Danzig - Deth Red Sabaoth
Ray Van Horn, Jr.
It's been awhile since Glenn Danzig's let the air breathe in his solo work. While he's created some dense, heavy and sometimes brutal albums (Circle of Snakes being perhaps his fiercest), the drafty, fun permeation circulating through his earlier ventures--i.e. the Misfits and especially Samhain--has only ventilated in Glenn's solo records at random. Danzig III: How the Gods Kill might be the only truly lofty album Glenn's recorded post-Samhain, even if Danzig IV was well-entertaining in its lost highway dirty black summer transience.
Glenn's ninth solo album Deth Red Sabaoth is a stark and stripped reminder why we were all drawn to this cat in the first place. Deliberately naked and barren in production, Glenn's torn-down values on Deth Red Sabaoth leaves for a dichotomy of sweet and nasty riffs courtesy of Prong and Ministry journeyman Tommy Victor--rolling through his second stint behind Danzig.
Its blatant clunkiness drifts backwards almost unapologetically to a criss-cross-crash of Glenn's career courtesy of November Coming Fire, Legacy of Brutality, Black Aria and Danzig III. There's nothing pretty about the opening chugs and fret jerks of the opening number "Hammer of the Gods," but its massive marching tempo is the coolest strut Glenn's sauntered out in quite a bit. Tommy Victor leads a teetering sashay of electric swagger on "The Revengeful" and he serves up a flashpoint scorcher of a solo while Danzig caterwauls in his inimitable Morrison-esque fashion. Yes, Glenn's Lizard King drawl has always been his shtick, yet Danzig sounds more relaxed peeling off his own answer-and-call braying than he has the past few albums.

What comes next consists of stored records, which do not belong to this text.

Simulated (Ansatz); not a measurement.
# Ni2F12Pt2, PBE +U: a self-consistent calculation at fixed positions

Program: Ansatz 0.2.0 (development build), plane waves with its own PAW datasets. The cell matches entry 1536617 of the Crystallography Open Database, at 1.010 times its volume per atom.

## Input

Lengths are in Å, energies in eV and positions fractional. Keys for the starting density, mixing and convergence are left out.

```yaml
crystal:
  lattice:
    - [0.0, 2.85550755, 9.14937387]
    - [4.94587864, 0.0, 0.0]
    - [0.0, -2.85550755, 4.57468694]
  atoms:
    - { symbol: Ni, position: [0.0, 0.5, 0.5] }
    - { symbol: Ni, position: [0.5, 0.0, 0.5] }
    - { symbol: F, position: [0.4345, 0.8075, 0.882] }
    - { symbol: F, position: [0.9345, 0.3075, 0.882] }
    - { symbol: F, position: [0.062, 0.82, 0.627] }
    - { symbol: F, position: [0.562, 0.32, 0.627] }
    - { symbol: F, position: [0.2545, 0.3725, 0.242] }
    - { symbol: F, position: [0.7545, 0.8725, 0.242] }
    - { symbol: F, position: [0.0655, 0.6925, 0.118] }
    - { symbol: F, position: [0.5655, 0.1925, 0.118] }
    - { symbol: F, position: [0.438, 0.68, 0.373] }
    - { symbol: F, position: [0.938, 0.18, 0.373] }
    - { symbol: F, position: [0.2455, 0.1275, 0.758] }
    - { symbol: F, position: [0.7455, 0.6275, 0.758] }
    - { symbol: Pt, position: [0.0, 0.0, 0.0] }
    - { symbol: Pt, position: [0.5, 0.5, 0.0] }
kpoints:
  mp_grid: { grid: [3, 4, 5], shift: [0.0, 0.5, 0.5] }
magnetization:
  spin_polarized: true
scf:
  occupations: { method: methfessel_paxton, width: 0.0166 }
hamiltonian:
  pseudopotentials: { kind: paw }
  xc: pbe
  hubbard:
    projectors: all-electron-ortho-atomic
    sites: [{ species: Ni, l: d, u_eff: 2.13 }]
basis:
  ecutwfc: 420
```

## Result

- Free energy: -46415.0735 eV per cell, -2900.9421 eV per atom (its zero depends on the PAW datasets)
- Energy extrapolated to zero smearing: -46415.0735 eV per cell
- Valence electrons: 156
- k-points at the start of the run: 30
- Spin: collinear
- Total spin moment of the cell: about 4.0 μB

Something about calling his shots in assembling Deth Red Sabaoth gets passed down to the verve of the album itself. Without his standing in the industry, some might call Deth Red Sabaoth sloppy and amateurish. Yet the grimy tone is all part of the scheme and it works beautifully on the slinky, gnashy "Rebel Spirits," where even the choppy double bass rolls assume a rhythm unto their own while serving the downward drive of the song overall. Listen to Tommy Victor practically jizz all over his solo on this ripper.
The slide 'n shamble drive of "Black Candy" (fed in heavy clomps by Danzig himself on the drums) is near camp, yet Victor downpicks, draws back his distortion and regurgitates it all with piercing high note yelps. Right afterwards, Victor strums out a delicate intro for "On a Wicked Night" before turning his guitar into a buzzsaw. Interesting enough on this number, Danzig's vocals are captured in such isolation they sound like he's imprisoned in an antechamber, wailing to get out.
"Deth Red Moon" is a quick howdy back to the first Danzig solo album with a melody tweak borrowed from "Mother" before salivating an at-home messy set of choruses hoisted from the Legacy of Brutality years. Paired together, it's cooler than you think. Ditto for the hellacool "Ju Ju Bone," which captures the flavors of Danzig III and Initium within a subtle rock construct ala The Kinks and Aerosmith.
Not quite having his Black Aria couplet purged out of his system, Glenn Danzig issues the cryptic piano and chant swoon, "Pyre of Souls: Incanticle" and its thunderous sequel "Pyre of Souls: Seasons of Pain." The latter reminds Glenn's listeners he still has a savory set of chops he can spool with comfort when called upon, while the former is the bombastic climax of the "Pyre" pair, as well as Deth Red Sabaoth itself. Tommy Victor's distortion bombs on "Season of Pain" make his Prong work look like he was merely goofing around on Saturday afternoons, criminey. Forget snapping your fingers; worry about the audile orgasms gushing from your ears after savoring this display of fret intensity.
Glenn lays down most of the bass tracks himself on Deth Red Sabaoth (though Steve Zing retains his road dog rights) and he brings in Johnny Kelly for his first recording session under the Danzig moniker--though Kelly officially hooked up with the band between 2002 and 2003. On Circle of Snakes, Tommy Victor dominated the album to such extremes Glenn's vocals fell into a tone-drenched abyss. This time, Danzig and Victor open all the spaces in the studio and fill them with boom--but not so much where one or the other's presence gets lost in translation.
Deth Red Sabaoth is like reading Faust, Sandman and Hellblazer comics to a fuzzy rip by someone whose cultish music has historically given them soundtrack. With Glenn's own splatterpunk comic line, Verotik moistening up the underground, Deth Red Sabaoth is reflective of a guy who's rubbed elbows with The Crypt Keeper as much as he has The Crimson Ghost and Beelzebub.
There's nothing sexy about this record, not even in a dark, sensual manner which has attracted Goths, vamps and chicken-ripping freaks to Glenn in the past. Deth Red Sabaoth is Glenn Danzig getting down and getting real. More, please.